3.25.2007

Christopher D. Rose

On Sunday, March 18, The Chronicle published a special insert, Profiles of Sacrifice, which listed the names of the 3,211 members of the U.S. Armed Forces killed in Iraq since the war began four years ago. That number is now 3,235. The section contained brief profiles of the thirty-six servicemembers from the Bay Area who lost their lives in Iraq. The text of the profile on Army Spc. Christopher D. Rose is below:

On Christmas, Christopher D. Rose's parents placed a small tree on his grave. On Valentine's Day, they brought him a card.

Every day, they drive from their Daly City home to Golden Gate National Cemetery in San Bruno before Rudy starts his night job as a security guard and Margaret her graveyard shift at Target.

They tell their son that they miss him, that they love him. They pass on messages and cards from family and friends who know the couple religiously visits their son, Army Spc. 4 Christopher D. Rose, 21, who was killed June 29 by a bomb in Baghdad, two years after he had enlisted in the Army.

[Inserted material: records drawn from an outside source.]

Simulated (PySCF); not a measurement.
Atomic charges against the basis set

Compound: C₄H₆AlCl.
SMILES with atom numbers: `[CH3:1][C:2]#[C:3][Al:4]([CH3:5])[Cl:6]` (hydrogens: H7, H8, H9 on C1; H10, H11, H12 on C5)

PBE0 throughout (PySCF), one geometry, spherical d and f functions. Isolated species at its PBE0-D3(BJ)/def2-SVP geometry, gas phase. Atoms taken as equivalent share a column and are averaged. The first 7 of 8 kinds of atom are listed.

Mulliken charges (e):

"If we didn't go to the cemetery every day, I would go crazy," said Margaret. "It's great to tell him hello."

On Feb. 4, what would have been his 22nd birthday, they bought his favorite rum cake and, together with family, sang him happy birthday. Their son, they said, was so kind and ebullient. He told them he joined the Army to keep his family safe.

They savor memories of his two-week visit home in May, and wonder if he sensed his impending death and was saying goodbye. He visited favorite elementary, middle and high school teachers in San Francisco. At one gathering, his mother spotted him watching quietly from a distance as everyone enjoyed a party.

"I'm putting it in my mind -- the memories I want to take with me," he told her.

He had already lived through hell in Iraq. Not long after arriving in November 2005, a roadside bomb exploded near his humvee. His sergeant ordered him to fire on some figures Rose had spotted running away, his father said. When the troops examined the bodies, they discovered children with a remote detonation device. The young soldier never got over it.

His mother has agonized over whether their son suffered before he died. And then her husband Rudy had a dream in which Christopher appeared and explained, "All I heard was an explosion and my legs went numb."

"The message to me is 'I didn't suffer,' said Rudy, who cries every day.